Words by Ian Cameron
First name(s): Jack
Last/Family name: James McGarry
Originally from: Belfast
At: New York
Jack McGarry, formerly of the Merchant Hotel in Belfast, has been living in New York for 18 months in preparation for The Dead Rabbit, which he is opening with long-time mentor Sean Muldoon. He tells how their plans for next month's eagerly-awaited opening have been delayed because of Hurricane Sandy and talks about the pressure of meeting expectations of this much-publicised venue.
The site of The Dead Rabbit was in the hurricane mandatory evacuation zone. The storm surge was 6-7 feet, compounded by the full moon and high tide. There was just so much water, it was like The Day After Tomorrow. Our basement was flooded, but in a way we were the luckiest bar in that entire area as we didn't really have anything of value in the cellar yet. Three weeks later we would have had all our ice equipment down there. I know of other bars who have had $100,000 of damage and others have just been completely wiped out - one was completely swept away.
I can't believe how quickly New York got back on its feet. All the water was pumped out the next day, though we didn't have power for a few days and we didn't have hot water - that was inconvenient at the start, then after four-five days you were ready to pull your hair out. I think everyone underestimated the effect the hurricane would have and we're already hearing talk about levies in the future - there is only so much sandbags can do - and we're already being warned another winter storm is coming.
My eight months in London helped prepare me for life in this big city. At the Merchant you'd get an order and knock out the drinks like a machine but not really interact with the customer. I was young and brash, I wanted to be the best, I looked up to Nick Strangeway and Tony Conigliaro: I thought I could be the 'research' guy and the 'new wave' guy combined; and used to look at Peter Dorelli and think I would also be there forever. Leaving changed all that: on my first day at Milk & Honey in London they tell you you are crap and build you back up, and you also have to engage the entire room. That change was very difficult but it got me ready for the big city.
Moving here has definitely been a shock to the system. The quality of life is different: you work, get your wages, pay massive rent and don't have much money - certainly less than I had in London. But the pros are that this is one of the most amazing cities, with a huge diversity of people and ideas. Of course, I miss Belfast. I miss my mum's Sunday dinners, watching football with my dad, and certain other places and people.

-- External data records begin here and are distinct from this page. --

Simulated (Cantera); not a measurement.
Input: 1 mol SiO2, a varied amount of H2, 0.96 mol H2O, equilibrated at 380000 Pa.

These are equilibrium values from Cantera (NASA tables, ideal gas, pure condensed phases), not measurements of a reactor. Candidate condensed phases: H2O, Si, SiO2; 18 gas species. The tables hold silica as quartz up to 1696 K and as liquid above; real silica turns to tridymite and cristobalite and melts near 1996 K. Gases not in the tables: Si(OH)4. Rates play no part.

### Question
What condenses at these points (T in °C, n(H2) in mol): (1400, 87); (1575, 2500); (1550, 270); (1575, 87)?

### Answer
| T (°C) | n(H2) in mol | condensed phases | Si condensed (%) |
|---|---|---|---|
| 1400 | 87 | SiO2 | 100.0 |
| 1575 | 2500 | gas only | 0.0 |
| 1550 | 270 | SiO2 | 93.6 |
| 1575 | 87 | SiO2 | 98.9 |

My bartending has matured significantly since I've been here and I can see clear differences in style both sides of the Atlantic. The merchant was all about the drink and the execution of the drink. Then at Milk & Honey London I learned to think on my feet and to work the room. Over here I get the feeling that I am on stage all the time and my performance is being scrutinized - you have to give a thousand per cent all the time. Guests are supportive, they love talent and passion they will endorse it and encourage it. They also know good drinks. At the moment I'm noticing people are taking the seriousness out of cocktail drinking - the days of the speakeasy and waiting 15 minutes for your drink are well and truly over. With The Dead Rabbit, we are hoping to bringing everything we have learned but do it in an unpretentious, convivial way.
We started out saying we were not going to do big menus, but after the Merchant we realised that was kind of our signature. Writing The Dead Rabbit's menu has taken nine months start-to-finish. No stone has been left unturned in our research. Because of the way we combine pub and cocktail bar we've tried to accommodate every type of drinker, even health conscious, lower alcoholic drinks. Punch plays a big part at the forefront of the book - I love the whole communal aspect of drinking, the ritual. There are 17th, 18th and 19th century drinks; American, French and English drinking traditions; flips, fizzes and absinthe drinks; 'Cocktails', strictly defined, are really at the back of the menu. Part of my anxiety is wondering if the menu is too advanced. But I always come round and I'm feeling confident without being egotistical.
It's a phenomenal feeling seeing the venue come together. The bars are in now, and in the next two-to-three weeks everything else will come together. We're working on our training manuals, we have an idea of everyone that will work there - we're talking young and upcoming bartenders: I want fresh and enthusiastic people that can bring the room to life, not egos.
The hurricane has delayed us a week or two and we're looking at opening The Dead Rabbit in mid-December. We're definitely feeling the pressure now that it's so close, and sometimes I wake in the middle of the night thinking how much we have to live up to. We've been eating, sleeping and breathing this thing for so long, our lives are invested in it, we've left our families behind and we are staking our reputations on this working. But ultimately I'm confident that this amalgamation - pub and cocktail bar under one roof - makes sense. I know there will be problems but I am ready and I can't wait for everybody to see what we've been talking about for so long.